Reputation: 9
I am trying to understand how to keep track of message ingestion with Kafka.
The workflow we follow right now is purging all the messages in the topics, and then we re-ingest with code changes. I need to know how successful those code changes are. In current state I am using Kafka Tool and manually refreshing the Total number of Messages, and keeping my results in a csv, which I know is not sustainable long term.
What are your recommendations on automating fetching the counts of messages in Kafka Topics? Ideally I would like to hit the topic on a minute by minute frequency and get the counts, as well as windows of time like 1 day etc.
*I cannot use KSQL because of stability issues we are having.
Upvotes: 0
Views: 10266
Reputation: 616
If you have metrics enabled. This is how you do in prometheus
sum(kafka_topic_partition_current_offset{topic="mytopic"})- sum(kafka_topic_partition_oldest_offset{topic="mytopic"})
Upvotes: 0
Reputation: 853
https://stackoverflow.com/a/63191575/163585
To get number of messages in kafka:
brokers="<broker1:port>"
topic=<topic-name>
sum_1=$(/usr/hdp/current/kafka-broker/bin/kafka-run-class.sh kafka.tools.GetOffsetShell --broker-list $brokers --topic $topic --time -1 | grep -e ':[[:digit:]]*:' | awk -F ":" '{sum += $3} END {print sum}')

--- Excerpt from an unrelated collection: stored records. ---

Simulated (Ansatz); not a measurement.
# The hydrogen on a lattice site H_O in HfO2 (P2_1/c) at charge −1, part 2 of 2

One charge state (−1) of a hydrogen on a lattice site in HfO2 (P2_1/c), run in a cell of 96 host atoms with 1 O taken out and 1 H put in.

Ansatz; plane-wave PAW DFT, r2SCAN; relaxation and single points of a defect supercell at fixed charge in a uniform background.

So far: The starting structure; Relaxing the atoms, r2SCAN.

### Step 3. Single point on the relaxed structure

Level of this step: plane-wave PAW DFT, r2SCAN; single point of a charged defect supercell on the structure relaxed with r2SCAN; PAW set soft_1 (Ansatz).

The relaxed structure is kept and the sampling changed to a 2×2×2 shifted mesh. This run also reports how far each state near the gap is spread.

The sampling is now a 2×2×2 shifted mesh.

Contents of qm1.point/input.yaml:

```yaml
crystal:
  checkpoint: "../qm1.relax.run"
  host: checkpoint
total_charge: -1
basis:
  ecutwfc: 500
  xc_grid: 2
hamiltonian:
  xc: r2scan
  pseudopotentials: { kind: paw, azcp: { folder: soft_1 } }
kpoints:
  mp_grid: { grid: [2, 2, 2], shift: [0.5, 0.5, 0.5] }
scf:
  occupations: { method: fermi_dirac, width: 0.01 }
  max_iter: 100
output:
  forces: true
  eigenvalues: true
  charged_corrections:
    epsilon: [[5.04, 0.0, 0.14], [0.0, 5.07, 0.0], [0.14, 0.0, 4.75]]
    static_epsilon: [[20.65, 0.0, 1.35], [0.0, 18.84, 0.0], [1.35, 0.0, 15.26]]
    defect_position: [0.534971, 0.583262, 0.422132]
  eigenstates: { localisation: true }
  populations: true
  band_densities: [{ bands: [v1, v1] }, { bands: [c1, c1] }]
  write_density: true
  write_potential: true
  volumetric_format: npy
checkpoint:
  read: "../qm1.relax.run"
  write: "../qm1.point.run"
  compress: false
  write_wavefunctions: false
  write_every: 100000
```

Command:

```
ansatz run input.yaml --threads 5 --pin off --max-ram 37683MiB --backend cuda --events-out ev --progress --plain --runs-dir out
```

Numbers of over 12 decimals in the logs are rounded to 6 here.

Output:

sum_2=$(/usr/hdp/current/kafka-broker/bin/kafka-run-class.sh kafka.tools.GetOffsetShell --broker-list $brokers --topic $topic --time -2 | grep -e ':[[:digit:]]*:' | awk -F ":" '{sum += $3} END {print sum}')
echo "Number of records in topic ${topic}: "$((sum_1 - sum_2))
where option --time -1
=> current max offset & --time -2
is current min offset.
Number of messages in the kafka as after retention period messages will be deleted from topic so offset != count of messages**
Upvotes: 0
Reputation: 39830
Counts on messages is also dependent on the log compaction.
For example, you might observe "strange results" when log compaction is effective for one topic.
Say you have a topic myTopic
that has 100 messages in total. Assuming that you have a log compaction policy that takes effect now, the count might be reduced to say 20 messages because older messages have been compacted.
In order to get the message count per partition, you can use the following command:
kafka-run-class kafka.tools.GetOffsetShell \
--broker-list localhost:9092 \
--topic myTopic
and the result would be something similar to the one below (assuming myTopic
has 3 partitions):
myTopic:2:34
myTopic:1:33
myTopic:0:33
Alternatively, for overall sum you can use this one:
./bin/kafka-run-class.sh kafka.tools.GetOffsetShell \
--broker-list localhost:2181 \
--topic myTopic \
--time -1 \
--offsets 1 \
| awk -F ":" '{sum += $3} END {print sum}'
You might also find some Kafka Monitoring Tools useful in this context. More precisely, CMAK
(aka kafka-manager
) has one section in metrics about Summed Recent Offsets
Upvotes: 3